Review: Being from the Bay Area I admit this book was fun to read for the places he's been. I am heartbroken, and a genius, and I found this book to be the bravest book I've ever read. Dave is every bit as jaded and judgemental as I am having suffered almost as much as I have, but he has an incredible ability to be so brazen and honest. At 29, he is still too young to know the full impact of his thoughts but luckily his little brother Toph, like so many of our children, is watching him and I'm sure will keep him in line. It would be interesting to hear his sister Beth's story and to hear more of Toph's thoughts. I'm sure their stories would be every bit as heartbreaking, but the question is..who else among us is courageous enough to be so exposed?

Rating: 5 stars
Summary: Profoundly moving, yet light to the touch
Review: I will never claim to be David Foster Wallace and won't attempt to do justice to his blurb on the back but basicly his point is that eggers has just tremndous guts to spend this entire book in every line from the banal of everyday to the scenes of grief coated in this very pure reverence. this book challenges the reader by not heavy handedly underlining the things beneath the text. Eggers skips the dramatic pauses and expresses a human story genuine above all things. AHWOSG is an emotion always on the fringe of coming forward. Eggers allows you to know what is behind the curtain without letting you see him look the other way. It is an amazing, accessible trip. The kind the sits on your mind not heavy, but like another voice; a borrowed pair of eyes to see from the outside in.

Rating: 4 stars
Summary: A Not Unaffected Tale of Staggering Pretty-Goodness
Review: This is something which I can strongly recommend to people in the 25-40 age group. You'll probably find a lot of yourself in Eggers' writing, especially those of you who've ventured away from home and have escaped the clutches of suburban mediocrity.

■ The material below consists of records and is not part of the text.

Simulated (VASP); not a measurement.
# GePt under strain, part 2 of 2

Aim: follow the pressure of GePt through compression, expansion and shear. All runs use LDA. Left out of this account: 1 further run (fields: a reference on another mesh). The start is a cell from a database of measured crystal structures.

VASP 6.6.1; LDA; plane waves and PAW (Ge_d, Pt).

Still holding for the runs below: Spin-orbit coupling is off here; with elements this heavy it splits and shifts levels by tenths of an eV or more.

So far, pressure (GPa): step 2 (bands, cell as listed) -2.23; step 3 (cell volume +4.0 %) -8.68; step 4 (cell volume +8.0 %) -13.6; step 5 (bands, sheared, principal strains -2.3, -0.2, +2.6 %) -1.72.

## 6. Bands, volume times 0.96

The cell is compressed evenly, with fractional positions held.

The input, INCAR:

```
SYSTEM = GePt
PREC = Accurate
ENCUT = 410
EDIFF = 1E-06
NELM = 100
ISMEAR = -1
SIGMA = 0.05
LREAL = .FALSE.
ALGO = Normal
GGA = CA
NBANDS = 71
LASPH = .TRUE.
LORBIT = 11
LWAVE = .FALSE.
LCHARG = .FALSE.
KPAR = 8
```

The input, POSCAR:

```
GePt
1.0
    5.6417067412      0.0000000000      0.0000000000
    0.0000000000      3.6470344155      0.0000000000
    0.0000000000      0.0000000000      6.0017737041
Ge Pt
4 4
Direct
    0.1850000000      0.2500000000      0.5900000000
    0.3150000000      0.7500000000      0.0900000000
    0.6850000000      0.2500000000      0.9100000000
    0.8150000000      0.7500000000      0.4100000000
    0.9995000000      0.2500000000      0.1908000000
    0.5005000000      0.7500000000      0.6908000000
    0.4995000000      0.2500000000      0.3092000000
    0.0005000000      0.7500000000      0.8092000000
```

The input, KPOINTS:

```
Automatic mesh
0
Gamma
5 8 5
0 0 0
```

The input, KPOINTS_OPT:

Eggers ventures close to pretension at times, but the meat on these bones is pretty substantial. While I can't personally relate to raising a child, I could relate in many ways. I moved to San Francisco from the MidWest at roughly the same time Eggers did and moved away pretty much the same time (for similar reasons). The San Francisco he remembers is the San Francisco I remember (sort of).

There is a pathos to his writing and the love he feels for his brother is touching. He has a fantastic talent for making the reader feel his joys, his sadness, his regrets, etc. that makes the book a fun and sometimes thrilling trip to take.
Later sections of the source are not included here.